Shell scripting in Clojure part 2: A concrete example

This is a follow-up to “Shell scripting with Clojure“, which described how to make Clojure scripts easily runnable from the command line. In this part I would like to show the actual script we came up with @hanneshaataja in our afterwork Clojure session.

After taking a second look at the script few days after the session though, I realized that it was pretty damn ugly. We had naturally ran with the first thing that worked in the quick hackathon, so I wanted to refactor it quite a bit before posting it here for all to see. However I think it might Be interesting to show both the original and improved versions and see how they differ.

Purpose of the script

As a recap from the previous post, the purpose of the script was to go through a directory containing test result files generated by the Selenium testing framework and output the names of every failed test case.

Each test result file is an HTML document that contains a summary table that lists the test cases in a particular test suite. Rows of failed test cases have a “status_failed” HTML class attribute:

<tr class="status_failed"><td><a href="#testresult1">TestCaseX</a></td></tr>

So, the script should just go through each file, find the rows with the class status_failed and pick up the test case names which are nested in the <td> and <a> elements.

Version 1 – Not like this

Here is the first version of the script. Now my sense of what is idiomatic Clojure is not very strong yet, but I’m pretty sure this is not proper. After the code I’ll list what I thought was wrong with it.

(By the way, I’m posting the code as embedded Gists because the Clojure syntax highlighting of WordPress doesn’t seem to work that well. Especially the comments are annoying some as some words get highlighted. Unfortunately some content aggregators like Planet Clojure don’t seem to show to display Gists)

My first problem with the first version was that it wrote the results into a file. Since this is a command-line script it makes more sense to write the results into standard output so that the user of the script can then decide what to do with the results: write them to a file or e.g. pipe them to another program.

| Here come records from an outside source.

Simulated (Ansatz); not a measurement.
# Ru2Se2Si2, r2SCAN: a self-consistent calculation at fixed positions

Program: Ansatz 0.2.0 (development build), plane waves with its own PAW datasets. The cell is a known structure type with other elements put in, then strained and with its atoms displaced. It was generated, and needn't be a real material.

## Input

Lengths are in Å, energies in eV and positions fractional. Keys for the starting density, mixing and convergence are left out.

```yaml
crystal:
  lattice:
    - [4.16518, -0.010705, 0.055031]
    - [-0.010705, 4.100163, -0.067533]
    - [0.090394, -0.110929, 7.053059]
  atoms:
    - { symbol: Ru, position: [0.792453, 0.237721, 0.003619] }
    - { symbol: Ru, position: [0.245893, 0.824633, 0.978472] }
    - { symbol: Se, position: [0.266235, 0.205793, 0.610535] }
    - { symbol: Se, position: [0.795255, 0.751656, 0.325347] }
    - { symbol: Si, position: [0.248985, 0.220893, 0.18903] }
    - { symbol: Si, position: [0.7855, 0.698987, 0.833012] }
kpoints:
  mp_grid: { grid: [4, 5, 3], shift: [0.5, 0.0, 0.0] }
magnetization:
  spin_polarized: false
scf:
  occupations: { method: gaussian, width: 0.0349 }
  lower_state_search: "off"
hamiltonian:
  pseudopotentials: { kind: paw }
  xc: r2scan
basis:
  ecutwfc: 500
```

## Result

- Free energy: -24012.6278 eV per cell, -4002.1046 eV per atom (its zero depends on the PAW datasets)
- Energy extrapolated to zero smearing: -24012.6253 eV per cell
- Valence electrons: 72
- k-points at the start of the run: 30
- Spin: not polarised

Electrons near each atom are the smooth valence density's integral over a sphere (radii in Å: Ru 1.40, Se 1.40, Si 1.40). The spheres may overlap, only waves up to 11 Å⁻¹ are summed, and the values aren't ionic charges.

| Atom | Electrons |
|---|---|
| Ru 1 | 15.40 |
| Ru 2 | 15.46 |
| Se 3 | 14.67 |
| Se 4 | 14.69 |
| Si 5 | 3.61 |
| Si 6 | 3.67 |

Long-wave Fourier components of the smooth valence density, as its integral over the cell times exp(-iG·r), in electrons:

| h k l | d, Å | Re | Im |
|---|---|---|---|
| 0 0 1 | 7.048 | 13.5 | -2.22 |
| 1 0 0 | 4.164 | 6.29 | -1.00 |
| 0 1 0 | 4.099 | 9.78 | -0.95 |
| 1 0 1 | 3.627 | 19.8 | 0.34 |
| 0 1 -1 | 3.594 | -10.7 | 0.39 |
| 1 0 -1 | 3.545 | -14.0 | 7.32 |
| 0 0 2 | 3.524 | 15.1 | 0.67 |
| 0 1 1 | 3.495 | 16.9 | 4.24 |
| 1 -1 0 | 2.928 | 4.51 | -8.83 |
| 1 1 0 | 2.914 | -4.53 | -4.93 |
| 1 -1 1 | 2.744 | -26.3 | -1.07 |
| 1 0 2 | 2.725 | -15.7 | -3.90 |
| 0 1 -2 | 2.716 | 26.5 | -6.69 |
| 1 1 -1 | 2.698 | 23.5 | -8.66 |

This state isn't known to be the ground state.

Secondly the code itself feels pretty imperative, reflecting our non-FP-mindset: first we set up “variables” like input-dir and files with def, then iterate over the files and do something with them. I guess this is not a big problem in a quick one-off script like this but I nevertheless wanted try to rewrite it in a more functional way.

Third small issue was that the script would try to parse any file in the directory it was given whether they were HTML files or not. In our case the directory always contains only html files but it would be nice to have at least some sanity checking there.

Version 2 – Better I hope

The second version feels more idiomatic. The input directory and the files are no longer stored into a var using def, instead everything is a function.

Let’s go through the parts of the script in more detail:

(defn run
  "Finds and prints the names of failed test cases from the Selenium result
   files in the user provided or default directory"
  []
  (doseq
      [failed-test-case
       (->> (result-file-loc) (read-html-files) (find-failed-tests))]
    (println failed-test-case)))

The goal of the script is achieved by the subsequent calls of the following three functions, always passing the result of one to the next:

  • result-file-loc returns the directory of the files to read, which is passed to read-html-files
  • read-html-files creates a file seq of the HTML files in the directory and passes the sequence to find-failed-tests
  • find-failed-tests extracts the failed test case names from each file and returns them in a collection

The wrapping doseq iterates over each test case file name and prints it out.

Here are the individual functions in more detail:

(defn result-file-loc
  "Returns the location of the result files (either provided as the first
   command line argument or a default value of 'test/system/results'"
  []
  (let [first-cmd-line-arg (second *command-line-args*)]

    (if (or
         (nil? first-cmd-line-arg)
         (= ":headless" first-cmd-line-arg))

      ;; Default dir
      "test/system/results"

      ;; user provided dir
      first-cmd-line-arg)))

Nothing too special here. When the script is executed from command line with lein-exec, the second element in the global *command-line-args* contains the first command line argument (the first of *command-line-args* is the name of the script file). I also noticed that when evaluating the script in a REPL, the second element contains the value “:headless” so result-file-loc returns the default directory in that case also.

(defn read-html-files
  "Given a directory, returns a sequence of java.io.File instances of each .html
   file in the directory"
  [dir]

  ;; Include only files that end with .html
  (filter #(and (.isFile %) (.endsWith (.getName %) ".html"))
          (file-seq (clojure.java.io/file dir))))

read-html-files is quite similar to the first version. I just added the additional condition to the filter predicate so that only files ending with “.html” are included. This of course doesn’t stop the script from trying to e.g. parse non-HTML files that just happen to have an .html extension and so on. For the purposes of this script this enough though.

(defn find-failed-tests
  "Given a collection of Selenium test result files, returns the names of the
  failed test cases in the result files"
  [files]

  (reduce (fn [all-failed-tests file]
            (let [failed-tests
                  (->> file
                       (slurp)
                       (java.io.StringReader.)
                       (html/html-resource)
                       (extract-failed-test-names))]

              (if-not (empty? failed-tests)
                (apply conj all-failed-tests failed-tests)
                all-failed-tests)))
          []
          files))

find-failed-tests does the main work. Given the sequence of HTML files, it goes over them using reduce and accumulates a collection of the failed test case names which is finally returned.

In the first version we just iterated over the files and spat out the test case names ‘on the fly’ as they were encountered. In this version I wanted gather the names into a collection which could them be used for further processing (in this case just to print them out).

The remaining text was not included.